Most interesting to me in this collection is the character Thomas-Builds-The-Fire, he is a main character in and out of these stories. He seems to foreshadow events in Victor's life and on the reservation. In the short story The Trial of Thomas-Builds-The-Fire he is described as someone who has “a storytelling fetish accompanied by an extreme need to tell the truth (93).” He is on trial in this story for telling the truth. Often Thomas weaves stories from his minds eye and people don't like to hear them because they know that his stories hold the truth. So, instead they write him off as crazy or delusional. There was one story he told that, to me, foreshadowed Victor's character and summed up the stories in this book. In Alexie's A Drug Called Tradition Victor, Junior, and Thomas go out by the lake and take a drug in hope to see their calling or what they are supposed to do with their lives. To finally get their Indian names. Instead Thomas tells them, “Your past is a skeleton walking one step behind you, and your future is a skeleton walking one step in front of you... these skeletons are made of memories, dreams, and voices... That's what Indian time is. The past, the future, all wrapped up in the now (21-22).” This being the second short story in this particular collection really struck me. It is the reason, it seems, why the stories are told the way they are. The narrator's style of story telling always includes stories from the past, memories, and a question about tomorrow while happening usually in the present. I found this fascinating.
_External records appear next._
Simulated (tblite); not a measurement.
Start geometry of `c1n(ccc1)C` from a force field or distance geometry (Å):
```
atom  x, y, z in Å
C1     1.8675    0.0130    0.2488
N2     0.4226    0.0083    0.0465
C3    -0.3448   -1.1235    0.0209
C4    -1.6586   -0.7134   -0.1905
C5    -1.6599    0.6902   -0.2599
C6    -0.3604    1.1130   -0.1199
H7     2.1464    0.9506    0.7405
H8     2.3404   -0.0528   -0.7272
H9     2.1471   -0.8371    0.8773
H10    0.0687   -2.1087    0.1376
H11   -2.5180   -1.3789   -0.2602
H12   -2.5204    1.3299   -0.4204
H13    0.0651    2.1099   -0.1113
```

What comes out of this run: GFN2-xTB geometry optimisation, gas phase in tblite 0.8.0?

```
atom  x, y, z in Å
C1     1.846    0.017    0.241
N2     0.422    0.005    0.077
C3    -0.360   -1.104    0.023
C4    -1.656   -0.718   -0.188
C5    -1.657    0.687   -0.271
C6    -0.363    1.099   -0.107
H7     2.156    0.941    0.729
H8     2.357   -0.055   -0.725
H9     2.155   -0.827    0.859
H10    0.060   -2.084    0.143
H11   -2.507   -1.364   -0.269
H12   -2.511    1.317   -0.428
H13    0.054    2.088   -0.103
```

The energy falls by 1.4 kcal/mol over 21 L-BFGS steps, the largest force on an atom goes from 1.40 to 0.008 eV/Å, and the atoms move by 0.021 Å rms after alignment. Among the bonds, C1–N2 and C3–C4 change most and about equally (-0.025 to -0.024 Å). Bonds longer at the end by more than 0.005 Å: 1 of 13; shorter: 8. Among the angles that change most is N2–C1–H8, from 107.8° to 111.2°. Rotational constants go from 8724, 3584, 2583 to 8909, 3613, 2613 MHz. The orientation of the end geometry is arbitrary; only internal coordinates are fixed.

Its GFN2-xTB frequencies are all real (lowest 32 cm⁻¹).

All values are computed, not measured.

Posted by: Krista Behrends
2 comments:
I also found the story telling in this book to be key, an important element of the text. But even more than that I am broken hearted about how a culture so rooted in story telling has been oppressed to a point that it hasn't been able to share one of its greatest gifts to the general culture of this nation. Alexie is one of the first to do what he has in literature among his people. I can't help but think were missing out on an infinite amount ridiculously great stories.
melissapierresaint
I agree in the fact that i think the story telling was essential to the text. It was one of myt favorite parts. Where teh stories became a character and essential to help engage the reader.